US Supreme Court in McCulloch v. Maryland, 4 Wheat 316:
"If it could be said that the state had the power to
tax a right, this would enable the state to destroy
rights guaranteed by the constitutions through the
use of oppressive taxation. ... The power to tax
involves the power to destroy."
U.S. Supreme Court in Butcher's Union v. Crescent City, 111 US 746:
"The property which every man has in his own labor,
as it is the original foundation of all other
property, so it is the most sacred and inviolable. ...
to hinder his employing this strength and dexterity
in what manner he thinks proper without injury to his
neighbor, is a plain violation of this most sacred
property."
Oliver v. Halstead, 86 SE2d 859 (1955):
"There is a clear distinction between 'profit' and
'wages' or compensation for labor. Compensation for
labor cannot be regarded as profit within the meaning
of the law."
Stratton's Independence v. Howbert, 231 US 309 (1913):
"Income ... may be defined as the gain derived from
capital or from labor or from both combined."
The Supreme Court in Eisner v. Macomber, 40 SCt 192 and 252 US 189
(1920) and subsequently reaffirmed in Goodrich v. Edwards, 255 US 527
(1921):
* "... it becomes essential to distinguish between
what is, and what is not 'income'...
* "Congress may not, by any definition it may adopt,
conclude the matter, since it cannot by legislation
alter the Constitution, from which alone it derives
its power to legislate, and within whose limitations
alone, that power can be lawfully exercised ...."
* "Income may be defined as gain derived from capital,
from labor or from both combined, provided it be
understood to include profits gained through sale or
conversion of capital assets."
In the 1959 Tax Court case Penn Mutual Indemnity Co. v. Commissioner,
32 Tax Court page 681:
"The rule of Eisner v. Macomber has been reaffirmed
on so many occasions that citation of the cases to
this effect would be unnecessarily burdensome. To
depart from the rule at this late date would ignore
the sound principles upon which that case was decided
and would throw into confusion the fundamental income
tax structure and law as it has developed in the
almost half century which has elapsed since adoption
of the 16th amendment. That there cannot be 'income'
without a 'gain' accords with the common
understanding of the term, a test of construction
which is particularly appropriate in our system of
self-assessed Federal income tax ... Moreover, that
which is not income in fact manifestly cannot be made
such by the legislative expedient of calling it income
...."
So. Pacific v. Lowe, 238 F. Supp. 736, 247 US 330:
"'income' as used in the statute should be given a
meaning so as not to include everything that comes in.

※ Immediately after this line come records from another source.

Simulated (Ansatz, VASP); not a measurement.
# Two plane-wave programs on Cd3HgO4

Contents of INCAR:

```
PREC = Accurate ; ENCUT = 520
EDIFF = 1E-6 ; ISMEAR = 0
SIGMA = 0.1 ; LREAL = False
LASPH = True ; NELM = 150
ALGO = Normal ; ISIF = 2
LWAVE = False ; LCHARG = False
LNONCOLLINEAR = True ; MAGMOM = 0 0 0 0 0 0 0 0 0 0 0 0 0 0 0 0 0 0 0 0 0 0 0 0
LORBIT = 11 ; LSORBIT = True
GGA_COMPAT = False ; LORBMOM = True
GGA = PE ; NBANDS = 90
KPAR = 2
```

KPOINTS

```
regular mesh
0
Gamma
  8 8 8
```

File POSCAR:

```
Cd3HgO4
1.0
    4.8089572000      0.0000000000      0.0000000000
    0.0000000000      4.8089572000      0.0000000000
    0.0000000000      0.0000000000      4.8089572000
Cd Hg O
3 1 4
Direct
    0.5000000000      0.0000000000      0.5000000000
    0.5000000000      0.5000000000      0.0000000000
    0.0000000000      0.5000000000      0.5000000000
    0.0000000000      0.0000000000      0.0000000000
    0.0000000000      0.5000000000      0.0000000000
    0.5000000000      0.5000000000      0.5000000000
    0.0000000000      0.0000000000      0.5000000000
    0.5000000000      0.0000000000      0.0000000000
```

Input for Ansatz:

The true function of the words 'gains' and 'profits'
is to limit the meaning of the word 'income'.
Laureldale Cemetery Assoc. v. Matthews, 345 A 239, and 47 A.2d 277
(1946):
"Reasonable compensation for labor or services
rendered is not profit."
U.S. Supreme Court in Murdock v. Pennsylvania, 319 US 105, at 113 (1943):
"A state may not ... impose a charge for the e
njoyment of a right granted by the Federal
Constitution."
U.S. Supreme Court in Magnano Co. v. Hamilton, 292 US 40:
"The power to tax the exercise of a [ right ] ... is
the power to control or suppress its enjoyment."
President Jefferson, concluding his first inaugural address, March 4,
1801:
"... a wise and frugal government, which shall
restrain men from injuring one another, which shall
leave them otherwise free to regulate their own
pursuits of industry and improvement, and shall not
take from the mouth of labor the bread it has earned.
This is the sum of good government … "
Spreckels Sugar Ref. Co. v. Mclain, 24 SCt 382 (1904):
"the citizen is exempt from taxation unless the same
is imposed by clear and unequivocal language."
Oregon Supreme Court in Redfield v. Fisher, 292 P 813, pg 819 (1930):
"The individual, unlike the corporation, cannot be
taxed for the mere privilege of existing. The
corporation is an artificial entity which owes its
existence and charter powers to the state: but the
individuals' right to live and own property are
natural rights for the enjoyment of which an excise
cannot be imposed."
Long v. Ramussen, 281 F 236, 238 (1922):
"The revenue laws are a code or system in regulation
of tax assessment and collection. They relate to
taxpayers, and not to non-taxpayers. The later are
without their scope. No procedure is prescribed for
non-taxpayers, and no attempt is made to annul any of
their rights and remedies in due course of law. With
them Congress does not assume to deal, and they are
neither of the subject nor of the object of the
revenue law."
Reaffirmed in Gerth v. US, 132 F. Supp. 894 (1955) and
in Economy Heating Co. v. U.S., 470 F2d 585 (1972)
Regal Drug Co v. Wardell, 260 US 386:
"Congress may not, under the taxing power, assert a
power not delegated to it by the Constitution."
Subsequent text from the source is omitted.